During my studies, I always wanted to see a "purely category-theoretical" proof of the Snake Lemma, i.e. a proof that constructs all morphisms (including the snake) and proves exactness via universal properties. It was an interest little shared by my teachers and fellow students, but I have recently found the time to pursue it again.

There is a wonderful book on category theory containing such a proof: *The Handbook of Categorical Algebra*, Volume 2, by Francis Borceux. I have a question about the proof, however, which I can't seem to resolve.

The Snake Lemma is Lemma 1.10.9, and I have a problem with one of the preliminaries: Namely, the "restricted" Snake Lemma 1.10.8.

**Edit:** I scanned the diagrams in question from the book. The following is what we want, i.e. we want to construct $\omega$ from the rest of the diagram where all squares commute and all rows and columns are exact.

The construction is then as follows: $\Delta$ and $\Gamma$ are obtained by pull-back and we define $\Sigma:=\mathrm{Ker}(\Delta)$. Dually with $\Lambda$, $\Xi$ and $\Upsilon$.

On page 46, he says that

By lemma 1.10.1 and its dual, there are morphisms $\Psi$ and $\Omega$ making the diagram commutative and the outer columns exact.

I can not verify this statement. For instance concerning $\Psi$, it seems to me that in order to apply lemma 1.10.1, one would require that the sequence $(\Gamma,\lambda)$ is exact, but I do not see how that would follow from the construction. What am I doing wrong?!
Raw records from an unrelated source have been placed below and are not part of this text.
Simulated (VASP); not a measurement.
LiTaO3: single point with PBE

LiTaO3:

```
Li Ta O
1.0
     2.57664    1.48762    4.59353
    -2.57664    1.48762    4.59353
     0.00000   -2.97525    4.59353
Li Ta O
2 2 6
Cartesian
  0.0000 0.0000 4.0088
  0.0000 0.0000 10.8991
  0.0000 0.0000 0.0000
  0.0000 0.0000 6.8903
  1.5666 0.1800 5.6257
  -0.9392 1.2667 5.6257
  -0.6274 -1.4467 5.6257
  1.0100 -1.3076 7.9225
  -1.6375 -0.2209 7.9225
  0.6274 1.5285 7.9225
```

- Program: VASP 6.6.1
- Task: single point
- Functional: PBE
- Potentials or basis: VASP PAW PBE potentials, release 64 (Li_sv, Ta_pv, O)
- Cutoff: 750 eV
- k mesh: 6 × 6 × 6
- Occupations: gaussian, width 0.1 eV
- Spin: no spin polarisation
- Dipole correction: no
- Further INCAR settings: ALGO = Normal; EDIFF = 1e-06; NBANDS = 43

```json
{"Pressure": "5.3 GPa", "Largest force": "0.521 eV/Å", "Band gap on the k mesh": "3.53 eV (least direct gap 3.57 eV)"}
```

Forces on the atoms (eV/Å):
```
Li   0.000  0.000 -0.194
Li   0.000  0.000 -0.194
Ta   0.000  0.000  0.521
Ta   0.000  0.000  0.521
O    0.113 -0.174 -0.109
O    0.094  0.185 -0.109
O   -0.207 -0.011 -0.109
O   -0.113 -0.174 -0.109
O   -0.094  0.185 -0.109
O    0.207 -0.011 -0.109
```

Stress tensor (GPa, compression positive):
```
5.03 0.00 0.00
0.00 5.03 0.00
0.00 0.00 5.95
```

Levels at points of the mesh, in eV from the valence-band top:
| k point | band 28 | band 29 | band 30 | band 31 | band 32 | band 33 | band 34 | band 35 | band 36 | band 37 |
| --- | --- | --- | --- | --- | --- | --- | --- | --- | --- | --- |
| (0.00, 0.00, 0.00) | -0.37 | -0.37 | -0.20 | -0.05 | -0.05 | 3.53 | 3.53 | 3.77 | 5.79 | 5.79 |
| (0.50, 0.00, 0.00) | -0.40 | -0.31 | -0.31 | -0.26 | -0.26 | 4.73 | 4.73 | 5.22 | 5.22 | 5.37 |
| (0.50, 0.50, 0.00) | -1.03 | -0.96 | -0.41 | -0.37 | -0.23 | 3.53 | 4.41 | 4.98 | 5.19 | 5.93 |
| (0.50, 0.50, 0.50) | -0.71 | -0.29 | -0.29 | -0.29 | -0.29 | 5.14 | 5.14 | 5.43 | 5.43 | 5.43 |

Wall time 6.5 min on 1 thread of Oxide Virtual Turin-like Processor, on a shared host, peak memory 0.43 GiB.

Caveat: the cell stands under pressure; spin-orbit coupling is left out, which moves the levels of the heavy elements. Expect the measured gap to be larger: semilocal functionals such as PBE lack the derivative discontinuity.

**Edit:** Lemma 1.10.1 is the statement that in the following diagram, with commutative squares (1) and (2) and exact rows $(\zeta,\eta)$ and $(0,\nu,\xi)$ with $\gamma=\mathrm{Ker}(\theta)$, $\delta=\mathrm{Ker}(\lambda)$ and $\varepsilon=\mathrm{Ker}(\mu)$, there exist unique morphisms $\alpha$ and $\beta$ making the diagram commutative. Additionally, $(\alpha,\beta)$ is exact.